I am just going to toss out quotes that are floating around in my brain. Connect them in any way that you will.
- Libraries count circulations, door counts, and more. These are great numbers but we need to think bigger than this. How can we count hi-fives and hugs from our patrons? A hi-five from a teenager in a library is one of the most important things that can happen in a public library. How do we fix our broken world and help everyone see that there is value in hi-fives and hugs?
- Some people are good at customer service. Some people are good at using the public library as a canvas for their creative public programs. Recognize these talents in each and every individual and respect these talents. Don’t push people to be everything at once. Let them be themselves.
- The moments where we relax with each other, chat, and not force work are some of the best moments we can have in a library. Relax. Talk to each other. This is your job, not your life. Sit back, make some tea, and talk.
- Working in a public library is not about competition. It is about community. We are not here to be Library Journal Library of the Year 5 Star Winner Full Page Cover Spread. We are here to ensure that those that visit us and utilize our services leave with a smile.
Every blog post needs an image and here’s a great image of Prince being the fucking coolest person that ever lived.
ALSO PS: here’s a 14 minute track of all the background music in Purple Rain shhhh it is pretty darn amazing.
“Working in a public library is not about competition. It is about community. We are not here to be Library Journal Library of the Year 5 Star Winner Full Page Cover Spread. We are here to ensure that those that visit us and utilize our services leave with a smile.”
This is an awful confession. One of the reasons I knew I needed to leave my job is that I sensed that I was starting to lose my enthusiasm for reaching our students. I wasn’t doing a whole lot of the teaching I thought I was going to be doing and spending a lot of time getting rid of old books that should have been weeded out when they moved from the card catalog to the OPAC. I also didn’t really have the tools to be able to do the things that would have been helpful for our students as many are commuters. If I hadn’t set such high expectations, I think I could have kept going and kept my focus on the students, but I let other things bother me, like the politics between both campus libraries (my boss is not the library director). I move back and forth between guilt of not being satisfied professionally at the community college level and excitement about moving into an environment that has sexier things.

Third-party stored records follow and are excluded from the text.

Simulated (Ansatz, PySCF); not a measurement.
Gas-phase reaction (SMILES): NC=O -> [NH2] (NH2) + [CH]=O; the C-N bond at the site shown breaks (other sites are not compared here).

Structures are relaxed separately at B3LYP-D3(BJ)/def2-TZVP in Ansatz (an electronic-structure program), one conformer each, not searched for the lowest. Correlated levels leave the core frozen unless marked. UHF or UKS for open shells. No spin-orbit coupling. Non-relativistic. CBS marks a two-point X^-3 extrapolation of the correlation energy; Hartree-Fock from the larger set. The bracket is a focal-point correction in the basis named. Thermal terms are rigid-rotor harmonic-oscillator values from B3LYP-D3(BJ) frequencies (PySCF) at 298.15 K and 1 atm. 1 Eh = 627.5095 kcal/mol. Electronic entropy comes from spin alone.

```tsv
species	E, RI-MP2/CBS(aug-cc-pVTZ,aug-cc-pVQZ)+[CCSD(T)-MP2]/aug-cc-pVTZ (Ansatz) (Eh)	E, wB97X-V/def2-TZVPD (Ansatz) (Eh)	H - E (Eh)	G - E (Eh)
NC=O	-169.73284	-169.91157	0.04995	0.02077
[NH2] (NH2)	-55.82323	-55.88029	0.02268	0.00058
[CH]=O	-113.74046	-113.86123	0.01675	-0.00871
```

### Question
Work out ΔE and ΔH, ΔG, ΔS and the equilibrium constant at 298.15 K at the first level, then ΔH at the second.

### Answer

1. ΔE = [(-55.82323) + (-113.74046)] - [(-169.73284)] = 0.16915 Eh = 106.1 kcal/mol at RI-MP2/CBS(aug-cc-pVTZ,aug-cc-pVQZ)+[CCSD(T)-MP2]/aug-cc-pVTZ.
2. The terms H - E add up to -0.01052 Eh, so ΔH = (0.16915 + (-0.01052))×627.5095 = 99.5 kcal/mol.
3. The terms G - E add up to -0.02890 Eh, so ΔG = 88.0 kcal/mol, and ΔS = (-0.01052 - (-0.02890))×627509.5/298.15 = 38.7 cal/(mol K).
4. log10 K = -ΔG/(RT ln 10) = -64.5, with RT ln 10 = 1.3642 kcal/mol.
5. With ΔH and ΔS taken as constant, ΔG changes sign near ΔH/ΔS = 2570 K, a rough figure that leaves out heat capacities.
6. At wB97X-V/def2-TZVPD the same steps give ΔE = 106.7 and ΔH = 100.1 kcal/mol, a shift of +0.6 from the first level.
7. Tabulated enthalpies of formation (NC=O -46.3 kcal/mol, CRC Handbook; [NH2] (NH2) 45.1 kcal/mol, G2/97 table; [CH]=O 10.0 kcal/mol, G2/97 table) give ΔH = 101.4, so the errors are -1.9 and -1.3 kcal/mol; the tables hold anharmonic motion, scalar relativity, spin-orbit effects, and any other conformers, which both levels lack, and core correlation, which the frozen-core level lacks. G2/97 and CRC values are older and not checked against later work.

But I know our students deserve access to someone who is really present, so this move is good for both the campus I am leaving and myself.
Politics and unfulfilled ideas/enthusiasm can make it hard to stay in a job. I applaud you for recognizing you needed to move on. This is what our profession, and probably to a larger extent our world, needs. Stagnation isn’t a good thing.
BTW: you did a great job on that weeding project! I remember you blog posts about it.